This is a prediction interval, in each case, since we are talking about individual runs of 3 miles and 5 miles (not the mean blood sugar after all runs of 3 miles, which is what a confidence interval for the mean response would be). The procedure is to set up a data frame with the two distance values in it, and then feed that and the regression object into predict, coming up in a moment.

dists <- c(3, 5)
dist.new <- tibble(distance = dists)
dist.new

The important thing is that the name of the column of the new data frame must be exactly the same as the name of the explanatory variable in the regression. If they don’t match, predict won’t work. At least, it won’t work properly. It won’t give you an error, but it will go back to the original data frame to get distances to predict from, and you will get very confused.

Then, predict:

pp <- predict(runs.1, dist.new, interval = "p")
pp
##         fit       lwr       upr
## 1 115.50952 104.37000 126.64905
## 2  64.76667  51.99545  77.53788

and display this with the distances by the side:

cbind(dist.new, pp)

or

data.frame(dist.new, pp)

Blood sugar after a 3-mile run is predicted to be between 104 and 127; after a 5-mile run it is predicted to be between 52 and 77.5.

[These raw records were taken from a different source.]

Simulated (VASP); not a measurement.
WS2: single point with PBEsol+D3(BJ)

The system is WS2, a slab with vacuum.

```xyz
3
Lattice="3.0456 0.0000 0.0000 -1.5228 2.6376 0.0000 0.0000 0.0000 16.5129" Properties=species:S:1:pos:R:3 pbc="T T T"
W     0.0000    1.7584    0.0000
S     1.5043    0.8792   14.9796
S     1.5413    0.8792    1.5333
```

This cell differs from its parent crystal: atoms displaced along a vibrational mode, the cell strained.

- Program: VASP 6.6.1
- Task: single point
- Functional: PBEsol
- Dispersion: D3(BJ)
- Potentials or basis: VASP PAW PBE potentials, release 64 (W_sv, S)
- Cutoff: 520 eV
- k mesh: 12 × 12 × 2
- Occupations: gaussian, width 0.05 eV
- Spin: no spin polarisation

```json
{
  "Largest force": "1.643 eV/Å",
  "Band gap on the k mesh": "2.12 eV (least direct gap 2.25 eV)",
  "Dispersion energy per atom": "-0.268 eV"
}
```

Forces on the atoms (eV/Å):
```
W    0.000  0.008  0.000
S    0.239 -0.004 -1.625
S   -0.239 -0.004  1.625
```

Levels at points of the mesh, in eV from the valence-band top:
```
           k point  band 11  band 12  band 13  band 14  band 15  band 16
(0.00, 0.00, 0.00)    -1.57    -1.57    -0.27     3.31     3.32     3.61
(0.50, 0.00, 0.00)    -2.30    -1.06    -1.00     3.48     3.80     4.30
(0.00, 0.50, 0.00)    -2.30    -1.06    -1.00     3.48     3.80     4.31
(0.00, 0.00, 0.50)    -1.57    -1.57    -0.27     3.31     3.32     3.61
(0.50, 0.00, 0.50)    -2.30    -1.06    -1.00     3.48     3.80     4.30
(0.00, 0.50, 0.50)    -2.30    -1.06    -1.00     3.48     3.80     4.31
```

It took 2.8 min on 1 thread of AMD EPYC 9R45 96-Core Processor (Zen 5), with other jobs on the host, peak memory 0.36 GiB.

Extra: both cbind and data.frame are “base R” ways of combining a data frame with something else to make a new data frame. They are not from the tidyverse. The tidyverse way is via tibble or bind_cols, but they are a bit more particular about what they will take: tibble takes vectors (single variables) and bind_cols takes vectors or data frames. The problem here is that pp is not either of those:

class(pp)
## [1] "matrix" "array"

so that we have to use as_tibble first to turn it into a data frame, and thus:

pp %>% as_tibble() %>% bind_cols(dist.new)

which puts things backwards, unless you do it like this:

dist.new %>% bind_cols(as_tibble(pp))

which is a pretty result from very ugly code.

I also remembered that if you finish with a select, you get the columns in the order they were in the select:

pp %>%
  as_tibble() %>%
  bind_cols(dist.new) %>%
  select(c(distance, everything()))

everything is a so-called “select helper”. It means “everything except any columns you already named”, so this whole thing has the effect of listing the columns with distance first and all the other columns afterwards, in the order that they were in before.

  1. Which of your two intervals is longer? Does this make sense? Explain briefly.

Solution

The intervals are about 22.25 and 25.5 units long. The one for a 5-mile run is a bit longer. I think this makes sense because 3 miles is close to the average run distance, so there is a lot of “nearby” data. 5 miles is actually longer than any of the runs that were actually done (and therefore we are actually extrapolating), but the important point for the prediction interval is that there is less nearby data: those 2-mile runs don’t help so much in predicting blood sugar after a 5-mile run. (They help some, because the trend is so linear. This is why the 5-mile interval is not so much longer. If the trend were less clear, the 5-mile interval would be more noticeably worse.)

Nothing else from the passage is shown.